VIEPS, Monash University, P.O. Box 28E, Melbourne, Victoria, Australia

P. Layer

Geophysical Institute and Department of Geology and Geophysics, University of Alaska Fairbanks, Fairbanks, Alaska 99775-5780

T. Mernagh

Australian Geological Survey Organisation, GPO Box 378, Canberra, ACT 2601, Australia

J. Foster

Geodiscovery Group, P.O. Box 59, Sherwood, Queensland 4075, Australia

{dagger} Corresponding author: e-mail, Andy_R_Wilde{at}yahoo.com

We reinterpret the regional geologic setting of the giant Muruntau gold deposit and report new 40Ar/39Ar isotope age determinations and a laser Raman microprobe analysis of fluid inclusions. New 40Ar/39Ar isotope age determinations of hydrothermal sericite selvages to gold-stage quartz veins are in excellent agreement with older Rb-Sr dates on auriferous quartz veins. They suggest Triassic sericite formation at 245 and 220 Ma, some 30 m.y. later than subjacent felsic intrusions as defined by Rb-Sr data. These dates call into question the role of magmatic fluid, metal, and heat input. Indeed, the Rb-Sr pluton ages may be a reflection of hydrothermal activity rather than cooling from magmatic conditions.

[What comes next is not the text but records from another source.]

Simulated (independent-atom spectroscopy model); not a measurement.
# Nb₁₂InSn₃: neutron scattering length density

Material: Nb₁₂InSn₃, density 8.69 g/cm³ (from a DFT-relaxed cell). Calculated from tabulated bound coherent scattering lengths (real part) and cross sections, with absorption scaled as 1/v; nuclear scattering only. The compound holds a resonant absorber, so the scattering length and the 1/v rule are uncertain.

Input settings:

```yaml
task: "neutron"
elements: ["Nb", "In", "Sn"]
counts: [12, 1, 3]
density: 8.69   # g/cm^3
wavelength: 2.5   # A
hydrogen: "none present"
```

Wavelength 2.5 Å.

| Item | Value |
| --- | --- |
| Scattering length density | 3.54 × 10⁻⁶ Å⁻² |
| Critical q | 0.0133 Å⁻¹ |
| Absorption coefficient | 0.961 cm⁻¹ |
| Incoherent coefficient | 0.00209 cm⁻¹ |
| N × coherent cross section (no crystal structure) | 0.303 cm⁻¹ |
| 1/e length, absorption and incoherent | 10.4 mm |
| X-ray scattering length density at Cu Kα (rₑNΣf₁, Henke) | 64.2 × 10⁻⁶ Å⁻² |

The Muruntau deposit is situated adjacent to a major rift, which has been periodically active from the Devonian to the Tertiary and has accumulated a substantial thickness of chemical, volcaniclastic, and clastic sediments, including red beds and evaporites. We infer that the Muruntau deposit is so large because of the presence of a major source of reduced sulfur in these nearby evaporitic sediments, via thermochemical sulfate reduction. Some support for the role of reduced sulfur is provided by the presence of detectable H2S in fluid inclusions from late-stage auriferous quartz veins. Reduced sulfur-rich fluids could have been focused into the depositional site along major northeast-trending structures, which have influenced rift-basin architecture as recently as the Jurassic. Oxidation could, therefore, be an important ore-precipitating mechanism. A change from early CH4- to later syngold CO2-dominant fluid inclusions may be an indication of this process.